Earlier this week, Huron Consulting dropped an earnings restatement bombshell proving that you don't need to be an Indian services provider to mislead investors and call into question the future viability of your firm. According to the Reuter's story covering the news "shares of Huron Consulting Group Inc (HURN.O) lost 70 percent of their value in early trading on Monday, after the company said it will restate more than three years of earnings and announced the departure of its entire management team amid an accounting scandal". Making this an even more juicy story from a Spend Management perspective is the fact that Huron has had an active practice in sourcing and cost reduction in the past (Loren Trimble, who used to co-lead the Arthur Andersen practice before that firm's implosion, was hired to originally lead this group for Huron).
What happened in this particular case? Reuter's notes that "Huron's audit committee discovered shareholders of four businesses that Huron acquired between 2005-2007 redistributed portions of their acquisition-related payments among themselves and to certain Huron employees". One sell-side analyst in the report suggests that "there are legitimate worries about Huron being a going concern, but [we] cannot reasonably quantify the risk". And without question, just as another analyst noted, "the damage to Huron's reputation will likely be significant".
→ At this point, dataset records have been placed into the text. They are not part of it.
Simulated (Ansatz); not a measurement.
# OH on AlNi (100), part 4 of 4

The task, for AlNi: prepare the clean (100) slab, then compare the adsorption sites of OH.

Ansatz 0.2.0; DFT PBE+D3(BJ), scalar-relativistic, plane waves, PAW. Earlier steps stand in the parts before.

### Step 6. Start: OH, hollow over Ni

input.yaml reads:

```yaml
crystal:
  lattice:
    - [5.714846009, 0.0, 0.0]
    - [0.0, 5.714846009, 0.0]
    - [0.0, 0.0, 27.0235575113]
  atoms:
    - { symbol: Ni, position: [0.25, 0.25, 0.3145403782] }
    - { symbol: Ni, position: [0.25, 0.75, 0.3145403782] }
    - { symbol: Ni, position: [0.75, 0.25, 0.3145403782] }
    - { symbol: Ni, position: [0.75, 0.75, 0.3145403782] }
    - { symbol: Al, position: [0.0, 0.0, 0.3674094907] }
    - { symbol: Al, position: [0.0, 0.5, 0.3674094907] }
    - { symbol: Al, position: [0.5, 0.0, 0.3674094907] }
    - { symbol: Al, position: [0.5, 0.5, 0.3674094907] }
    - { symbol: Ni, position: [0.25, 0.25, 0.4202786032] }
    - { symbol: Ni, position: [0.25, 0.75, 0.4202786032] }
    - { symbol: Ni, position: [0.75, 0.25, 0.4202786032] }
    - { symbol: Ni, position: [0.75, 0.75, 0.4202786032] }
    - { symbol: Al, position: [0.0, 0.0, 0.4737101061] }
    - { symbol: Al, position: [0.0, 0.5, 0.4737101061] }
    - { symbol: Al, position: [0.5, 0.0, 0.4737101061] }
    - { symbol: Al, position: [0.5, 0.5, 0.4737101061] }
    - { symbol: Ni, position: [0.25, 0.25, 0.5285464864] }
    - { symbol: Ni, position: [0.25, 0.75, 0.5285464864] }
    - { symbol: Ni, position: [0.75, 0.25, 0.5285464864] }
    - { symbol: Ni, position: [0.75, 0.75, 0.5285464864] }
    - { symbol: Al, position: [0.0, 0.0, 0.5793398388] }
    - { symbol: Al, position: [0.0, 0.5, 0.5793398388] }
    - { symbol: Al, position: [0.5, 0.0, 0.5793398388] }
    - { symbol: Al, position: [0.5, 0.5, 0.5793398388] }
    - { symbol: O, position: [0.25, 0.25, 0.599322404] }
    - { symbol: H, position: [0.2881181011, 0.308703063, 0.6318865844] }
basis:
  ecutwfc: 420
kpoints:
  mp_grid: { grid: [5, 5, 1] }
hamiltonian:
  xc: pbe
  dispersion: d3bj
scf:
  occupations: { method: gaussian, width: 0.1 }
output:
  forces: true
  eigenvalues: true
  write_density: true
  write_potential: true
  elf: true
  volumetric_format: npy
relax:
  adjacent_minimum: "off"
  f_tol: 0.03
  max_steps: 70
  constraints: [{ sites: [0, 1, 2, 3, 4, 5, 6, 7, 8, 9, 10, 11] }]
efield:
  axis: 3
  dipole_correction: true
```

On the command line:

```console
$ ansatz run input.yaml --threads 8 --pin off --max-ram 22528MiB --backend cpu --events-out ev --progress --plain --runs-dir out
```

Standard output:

The cases of Huron and Satyam collectively prove that companies need to think just as much about supply risk management when it comes to services providers as direct material suppliers. Granted, it's one thing to swap out one IT body-shop for another, but when it comes to more specialized professional services, transitioning spend to a new supplier is not exactly a walk in the services park. As a final aside, I'm actually happy this happened to an American firm versus another Indian provider simply to prove that the risk can be just as high onshore as off. Sloppy accounting and fraud can happen anywhere. The key is to not only be prepared for it within your supply base, but to also have the ability to move quickly if and when it surfaces -- halfway around the world or in your own backyard.